[Marxism] 'Crisis' [was Gindin-Brenner debate]
Patrick Bond
pbond at mail.ngo.za
Fri Jan 4 22:41:28 MST 2008
Aside from data, where Bob has terrific material to use against
Leo/Sam/Martin in the David Coates book Approaches to Capitalism, I
think there's a bit of a semantic problem here.
If you take away 'catastrophism' or 'breakdown' or other red-flag words
about economic crisis, how about considering Robert Cox's definition,
from his Production, Power and World Order (1987): ‘the economy must
undergo some structural change in order to emerge from a crisis; in a
cyclical downturn, the same structure contains the seeds of its own
revival’.
In other words, if you need something like a countervailing logic - in
my view, destruction of overaccumulated capital (on a much greater scale
than simple obsolescence or wear-and-tear) - to get a capitalist system
out of its stagnation, then you have a crisis. A recession is just a
regular business cycle.
And then we can talk about matters such as crisis displacement (not
resolution), via relative/absolute s.v. extraction, and spatial,
temporal and accumulation by dispossession strategies.

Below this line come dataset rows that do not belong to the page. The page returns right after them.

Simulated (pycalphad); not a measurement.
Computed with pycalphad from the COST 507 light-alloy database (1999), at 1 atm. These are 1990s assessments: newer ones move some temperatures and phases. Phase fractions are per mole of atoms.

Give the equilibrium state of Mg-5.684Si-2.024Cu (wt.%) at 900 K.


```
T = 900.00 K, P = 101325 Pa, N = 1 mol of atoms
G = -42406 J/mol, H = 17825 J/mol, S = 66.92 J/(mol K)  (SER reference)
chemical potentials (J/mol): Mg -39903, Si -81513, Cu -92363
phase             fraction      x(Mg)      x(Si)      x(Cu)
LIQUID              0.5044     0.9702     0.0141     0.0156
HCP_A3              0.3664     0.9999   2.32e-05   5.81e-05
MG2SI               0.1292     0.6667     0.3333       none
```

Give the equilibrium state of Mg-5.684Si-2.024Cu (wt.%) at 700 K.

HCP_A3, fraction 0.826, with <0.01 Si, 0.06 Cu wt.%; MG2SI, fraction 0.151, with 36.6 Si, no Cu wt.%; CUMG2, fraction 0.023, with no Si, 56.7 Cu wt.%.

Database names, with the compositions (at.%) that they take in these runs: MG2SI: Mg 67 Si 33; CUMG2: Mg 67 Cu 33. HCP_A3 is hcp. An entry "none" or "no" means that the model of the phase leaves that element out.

But if Cox's use of the word makes sense, then why not describe the
period since the early 1970s as a crisis, insofar as sustained and
extreme forms of (combined/uneven) devalorisation have visited many
parts of the world, in ways that they didn't - within economic logic -
during the prior decades...
Cheers,
Patrick
Robert Brenner wrote:
> Dear Louis,
>
> Thanks for your note.
>
> When I first read your comments, having virtually no memory of this article
> --senility fast overtaking me--I thought, well, you may very well have a
> point, indeed more than one point.
>
> I would have been a bit embarrassed, but not really surprised, if I had used
> the term crisis carelessly at that moment and even, unintentionally, left
> myself open for a catastrophist interpretation.